Court of Appeals of Indiana
Mar 10, 2022
186 N.E.3d 598 (Ind. App. 2022)

Opinion

Court of Appeals Case No. 21A-CR-2118

03-10-2022

Deonte T. THORNTON, Appellant-Defendant, v. STATE of Indiana, Appellee-Plaintiff.

Attorney for Appellant: Anne Medlin Lowe, Williams & Piatt, LLC, Indianapolis, Indiana Attorneys for Appellee: Theodore E. Rokita, Attorney General of Indiana, Myriam Serrano, Deputy Attorney General, Indianapolis, Indiana


Attorney for Appellant: Anne Medlin Lowe, Williams & Piatt, LLC, Indianapolis, Indiana

Attorneys for Appellee: Theodore E. Rokita, Attorney General of Indiana, Myriam Serrano, Deputy Attorney General, Indianapolis, Indiana

MEMORANDUM DECISION

Mathias, Judge.

[1] Deonte Thornton appeals his sentence following his convictions for stalking and invasion of privacy pursuant to a guilty plea. He presents one issue for our review, namely, whether his sentence is inappropriate in light of the nature of the offenses and his character.

[2] We affirm.

Facts and Procedural History

[3] In August or September 2020, Thornton and his then-girlfriend S.C. came to live with S.C.’s grandparents, A.C. and D.C. (collectively "Grandparents"), in Bicknell, Indiana. "[W]ithin two weeks," D.C. saw Thornton "push and/or shove" S.C. during an argument. Tr. p. 9. Thornton and S.C. assured Grandparents that "there was no violence" between Thornton and S.C. and that everything was okay. Id.

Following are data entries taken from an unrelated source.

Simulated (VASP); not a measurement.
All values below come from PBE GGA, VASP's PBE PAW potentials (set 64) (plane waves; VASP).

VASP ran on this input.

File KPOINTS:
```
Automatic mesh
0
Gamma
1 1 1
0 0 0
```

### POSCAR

[4] In early December, S.C. discovered that Thornton was "cheating" on her. Id. at 10. S.C. spoke with D.C. about the situation, and S.C. mentioned that Thornton was "abusing her, and both physically and mentally." Id. At that time, S.C. and D.C. went upstairs, woke up Thornton, and told him that he needed to move out of the house. After "quite a bit of carrying on," Thornton left. Id.

[5] Approximately one week later, Thornton began to harass and threaten S.C. by phone, text messages, and on social media. And one day in late December, while S.C. was at work at McDonald's, Thornton called the restaurant and "got kind of heated trying to get some of her coworkers to send her out. He made calls to the place indicating that he was a police officer and they needed to send her out." Id. at 11. After that incident, S.C. obtained an order of protection against Thornton. Due to the holidays, Thornton was not served with the order of protection until January 3, 2021. After that, Thornton "started calling" and he drove "past the house in a car." Id. at 13. Grandparents installed surveillance cameras around the outside of the house, and they saw Thornton "sneaking through the yard" and trying to get into a back door to the house. Id. at 14. Grandparents grew "so concerned that [they] started sleeping in the living room" and would take turns "monitoring cameras" throughout the nights. Id. at 13.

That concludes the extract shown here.